Powder Coatings are “solid paint” which can be melted to form a continuous film over the substrate. Each powder particle contains resin, pigments, modifiers, extenders and curing agent, in case of thermosetting.
There are two types of powder coatings, thermosetting and thermoplastic.
Thermosetting Powder Coatings cross link and polymerize when heated and form a finished film. Once cured and crosslinked, this polymer network will not melt and flow again if heat is applied. The primary resins used in the formulation of thermosetting powder are epoxy, polyester, acrylic. In general, we refer to only thermosetting type of powder coatings.

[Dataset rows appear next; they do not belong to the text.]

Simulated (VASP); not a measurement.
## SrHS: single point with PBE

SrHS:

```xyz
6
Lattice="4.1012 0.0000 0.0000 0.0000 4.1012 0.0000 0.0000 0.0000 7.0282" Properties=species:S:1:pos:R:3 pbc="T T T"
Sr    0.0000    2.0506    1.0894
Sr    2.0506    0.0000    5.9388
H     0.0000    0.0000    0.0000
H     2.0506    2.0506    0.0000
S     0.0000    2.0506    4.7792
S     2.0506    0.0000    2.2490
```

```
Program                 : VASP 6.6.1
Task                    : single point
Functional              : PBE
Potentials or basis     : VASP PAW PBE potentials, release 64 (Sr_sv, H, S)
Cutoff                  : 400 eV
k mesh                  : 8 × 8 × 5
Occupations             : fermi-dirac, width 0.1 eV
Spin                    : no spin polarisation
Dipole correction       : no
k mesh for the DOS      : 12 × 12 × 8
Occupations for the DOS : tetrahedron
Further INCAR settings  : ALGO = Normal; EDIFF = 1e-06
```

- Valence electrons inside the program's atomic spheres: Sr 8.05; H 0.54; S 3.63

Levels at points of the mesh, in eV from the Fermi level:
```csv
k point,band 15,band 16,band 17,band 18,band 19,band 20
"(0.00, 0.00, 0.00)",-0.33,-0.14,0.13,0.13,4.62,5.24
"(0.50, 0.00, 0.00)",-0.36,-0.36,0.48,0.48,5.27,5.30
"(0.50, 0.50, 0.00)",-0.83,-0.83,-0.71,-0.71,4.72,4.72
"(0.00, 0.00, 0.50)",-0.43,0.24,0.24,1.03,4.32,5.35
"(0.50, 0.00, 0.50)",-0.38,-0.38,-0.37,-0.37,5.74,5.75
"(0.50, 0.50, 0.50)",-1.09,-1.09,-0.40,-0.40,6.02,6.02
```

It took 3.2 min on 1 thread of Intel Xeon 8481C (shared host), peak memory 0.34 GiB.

Thermoplastic Powder Coatings are non-reactive and do not chemically crosslink upon application of heat but melt and flow over the part in the oven. The film hardens once part cools down and will remelt upon application of sufficient heat. They are polyethylene, polypropylene, nylon, polyvinyl chloride, polyester and polyvinylidene flurides/fluorocarbons.
WHY POWDER COATINGS:
Powder Coatings offer significant advantages over liquid solvent-based stoving paints:
- Ready to use. No stirring, mixing or thinning is required.
- Solvents free. No thermal afterburning of solvents is required.
- Virtually no VOCs or negligible emissions to the environment.
- Excellent durability and weathering properties
- Safety and low fire hazard
- Cleaner working environment
- High utilization. Efficiency recovery of oversprayed powder can enable utilization figures of over 95% can be achieved.